Tensions were high Wednesday night at a packed public hearing about the nearly 600-seat middle school slated for the old Nathan’s lot on 86th Street.
The meeting – held at P.S. 264 in Bay Ridge, a once-controversial site itself – pitted the audience (made up of mostly neighbors of the lot) against a pair of representatives from the School Construction Authority (SCA), who were there in conjunction with Community Board 10 to collect testimony to help guide the school’s design process.
District 20 – which encompasses Bay Ridge, Dyker Heights and portions of Sunset Park and Boro Park – is among the city’s most overcrowded, with a shortfall of nearly 11,000 seats. That statistic, CB 10 Education Committee Chair Barbara Vellucci contended, more than justifies the need for another school in the board’s catchment area, which includes Bay Ridge and Dyker Heights.

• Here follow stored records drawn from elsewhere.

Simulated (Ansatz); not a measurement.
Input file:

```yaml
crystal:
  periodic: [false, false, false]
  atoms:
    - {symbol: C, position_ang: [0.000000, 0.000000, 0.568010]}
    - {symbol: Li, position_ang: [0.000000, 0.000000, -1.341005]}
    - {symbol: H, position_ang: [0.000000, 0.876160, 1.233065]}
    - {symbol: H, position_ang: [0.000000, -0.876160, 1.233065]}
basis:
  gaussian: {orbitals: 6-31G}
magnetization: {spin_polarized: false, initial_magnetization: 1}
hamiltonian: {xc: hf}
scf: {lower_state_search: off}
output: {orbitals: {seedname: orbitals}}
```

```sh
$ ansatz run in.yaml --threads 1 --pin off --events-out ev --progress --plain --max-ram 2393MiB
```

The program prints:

“It is a well-known fact that there is a need for schools in our district,” Vellucci said. “All of our current schools are over-utilized.”
However, residents rejoined, 650 86th Street is simply not the place for one, citing pedestrian safety, congestion and parking.
One resident, Ann Fawcett-Ambia, brought her own hand-drawn map, which highlighted, in red, areas like the entranceway to Gowanus Expressway, the nearby Ford dealership and a gas station at an already crowded intersection.
Fran Vella-Marrone, president of the Dyker Heights Civic Association, seemed to sum up the feeling in the room by saying, “We all know the problem. We need a school, just not at this location.”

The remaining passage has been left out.